Your Working Girl sat back in her chair. She thought some more.  The rain continued to pelt on the window and questions raced through her mind as quickly as the wind whipped around her weather vane.  Who is the intriguingly named Dr. Marketa Evans? Why does the mining industry love her so much?  What in the holy hot tamale is the Office of the Extractive Sector CSR Counsellor?  What ‘important role’ is it playing?

Here’s what a quick surf around the world wide web turned up.  The Extractive Sector is named that way because it refers to a sector that extracts material from under the earth’s surface, materials like minerals, oil and gas.  The Office of the Extractive Sector CSR Counsellor was set up in 2009 to probe complaints about Canadian mining company abuses in developing countries.  And, on an optimistic note, to introduce the idea of Corporate Social Responsibility — CSR for short — to mining companies.  Supposedly. But what did mining companies like about it?  It just didn’t add up.

Your Working Girl pulled her keyboard close and did a quick 411 on MAC CEO, Pierre Gratton.   A balding man of average height, Gratton seems to favour business suits and ties.  He has a practiced smile… you know, the kind of grin people use when they want you to think they like you.  He looks like he’s spent his life above ground, more of suit than a prospector.  He cut his chops at doing ‘mining association’ work on the west coast.

He says he thinks the Office of the Extractive Sector CSR Counsellor “contributed to a broader and deeper understanding of the expectations of the standards to which the Government of Canada expects the mining industry to conform” and “to an appreciation of the value of grievance and dispute resolution mechanisms.”

Whatever that means thought Your Working Girl.

Murray Klippenstein is a city lawyer with a neat trimmed beard and a bit of a haunted look. When he gets worked up, he’s like a dog with a bone.  The words Ipperwash and G20 are like please and thank-you to him.  He has a reputation around town.  Torontoist voted him a city hero in 2007.

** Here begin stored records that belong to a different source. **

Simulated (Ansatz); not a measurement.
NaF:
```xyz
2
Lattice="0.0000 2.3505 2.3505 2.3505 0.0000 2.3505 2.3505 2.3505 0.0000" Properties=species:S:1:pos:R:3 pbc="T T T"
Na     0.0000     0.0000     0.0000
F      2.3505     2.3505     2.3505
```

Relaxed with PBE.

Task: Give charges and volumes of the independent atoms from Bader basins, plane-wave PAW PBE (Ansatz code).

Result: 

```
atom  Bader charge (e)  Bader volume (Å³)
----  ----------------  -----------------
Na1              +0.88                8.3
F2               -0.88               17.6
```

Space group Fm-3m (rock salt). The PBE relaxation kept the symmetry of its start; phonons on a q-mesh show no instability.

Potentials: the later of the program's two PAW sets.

Over the winter he was back in the papers, suing HudBay Minerals Inc on behalf of the widow of a dead Guatemalan man and 11 women who say they were gang-raped by mine security personnel in Guatemala.

Klippstein didn’t mince his words when he told the CBC, “the office is basically a whitewash .… It’s a bogus PR job, as a cover for business as usual.”

The United Steelworkers went on record as not being impressed.  They are calling for penalties on Canadian companies who commit human and labour rights abuses abroad.

Here’s a few facts:  The Office of the Extractive Sector CSR Counsellor has never processed a full complaint. In the three cases they started, the mining companies named refused to participate.  And get this.  They don’t have to if they don’t want to.

The CBC reported that “the first complaint landed on the desk of … Marketa Evans, in April, 2011when a Mexican mining union and mine workers accused a Canadian company of human rights violations.  Within six months … the office’s investigation into allegations against Vancouver-based Excellon Resources Inc.’s La Platosa mine project was closed when the company refused to participate any further in the process.”

That can’t be good.  But it still didn’t explain what kind of attraction the mining companies had on NGOs.

Maybe the woman in the picture could provide a clue?  This Dr. Marketa Evans?  Who was she?  What was her story?

With a little more digging, Your Working Girl discovered she has a PhD in political science from University of Toronto which explains the doctor part of Marketa Evans.  She went to a Harvard Negotiation program.  Queen’s University taught her the Basics of Geology, Mining and Metallurgy.   She has blonde shoulder-length hair and a smiling face. She looks like she’d be at home at a peewee hockey practice.

But here was a woman who could definitely skate in any rink.  For a decade, she ran the Munk Centre for International Studies at University of Toronto for Peter Munk, Chairman and Founder of Barrick Gold.

More recently, she was Director, Strategic Partnerships, at Plan International Canada, one of the big three in the CIDA deal.

According to her official wrap sheet, Evans also founded an outfit called The Devonshire Initiative.  Click, click.   A glance at the member section of their website showed a couple of dozen logos that fell into one of two groups — one group was mining companies, the other looked familiar to Your Working Girl.  It was a veritable treasure trove of the most well-known international development organizations in Canada – from AMREF to World Vision.  Your Working Girl had never seen them all together like that before, unless it was at fundraising conference.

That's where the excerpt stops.